Almost all private sector IPOs allot shares to anchor investors, mainly mutual funds, insurance companies and global funds, one trading day prior to the issue opening.
More than a decade after its introduction, the government has decided to use the provision of anchor allotment for initial public offering (IPO).
Industry sources say the government will use the provisions for most of the upcoming IPOs.
“For large IPOs
like that of IRFC, getting anchor investors
on board brings has benefits. You can get nearly a third of the issue covered even before the IPO opens. Also, if large marquee names invest under the anchor quota, it prompts other investors
also to apply,” said an investment banker. Industry players said the provision would come in handy for forthcoming IPOs
like those of RailTel Corporation and Life Insurance Corporation.
Almost all private sector IPOs allot shares to anchor investors -- mainly mutual funds, insurance companies, and global funds -- one trading day prior to the issue opening. Shares are allotted at the discretion of investment bankers handling the IPO. Anchor investors, however, are barred from selling the shares for at least 30 days from the day of allotment.
Introduced in 2009, the concept is similar to that of a cornerstone investor in developed markets like the US and UK. Under this, the issuer can allot shares from the qualified institutional buyer (QIB) quota to institutional investors before the IPO opens.
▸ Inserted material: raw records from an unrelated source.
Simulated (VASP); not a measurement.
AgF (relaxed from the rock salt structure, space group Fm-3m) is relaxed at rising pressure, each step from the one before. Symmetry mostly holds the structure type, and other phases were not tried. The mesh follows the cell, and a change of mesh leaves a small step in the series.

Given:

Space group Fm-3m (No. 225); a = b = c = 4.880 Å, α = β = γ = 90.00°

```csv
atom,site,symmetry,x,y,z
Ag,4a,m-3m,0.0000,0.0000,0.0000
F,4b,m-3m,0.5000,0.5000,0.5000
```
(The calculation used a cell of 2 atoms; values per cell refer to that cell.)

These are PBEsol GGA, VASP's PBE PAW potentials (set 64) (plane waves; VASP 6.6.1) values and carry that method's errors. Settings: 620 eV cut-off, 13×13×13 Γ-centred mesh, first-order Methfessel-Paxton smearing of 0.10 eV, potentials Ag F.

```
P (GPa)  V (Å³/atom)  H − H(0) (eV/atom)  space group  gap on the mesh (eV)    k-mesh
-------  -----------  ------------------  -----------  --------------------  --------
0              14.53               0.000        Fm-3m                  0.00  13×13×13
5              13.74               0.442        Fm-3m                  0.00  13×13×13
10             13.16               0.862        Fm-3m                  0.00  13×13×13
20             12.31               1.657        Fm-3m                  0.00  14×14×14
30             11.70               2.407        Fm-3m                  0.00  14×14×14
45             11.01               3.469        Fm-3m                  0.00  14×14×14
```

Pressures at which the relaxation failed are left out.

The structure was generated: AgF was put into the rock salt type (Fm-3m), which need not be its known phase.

rules allow up to 60 per cent of the shares in the QIB quota to be allotted to anchor investors. Typically, 50 per cent of the overall IPO forms the QIB quota. Nearly 30 per cent of the overall issue size can be raised from anchor investors. Some IPOs have a mandatory 75 per cent QIB quota. In such IPOs, anchor investors can play an even bigger role.
Through anchor allotment, a firm can demonstrate the demand for shares by getting marquee investors on board. Other investors, particularly high net-worth individuals (HNIs), usually take cues from the QIB demand. Some say exercising anchor allotment will prompt foreign investment banks to go for PSU IPO mandates.
“Investment bankers have the liberty to allot shares under the anchor book. To exercise this benefit, many foreign players will aggressively go for IPO mandates for good public sector
companies,” said another investment banker.
Allotment to investors applying in the IPO has to be done on a proportionate basis. For issues that are hugely oversubscribed, large investors miss out on garnering adequate subscriptions.
Experts said using anchor allotment could be a double-edged sword. “Having a good anchor book can prop up things. However, if an issue fails to get good investors on board or if the anchor portion remains undersubscribed, it can also send a negative signal to the market,” said the banker quoted above.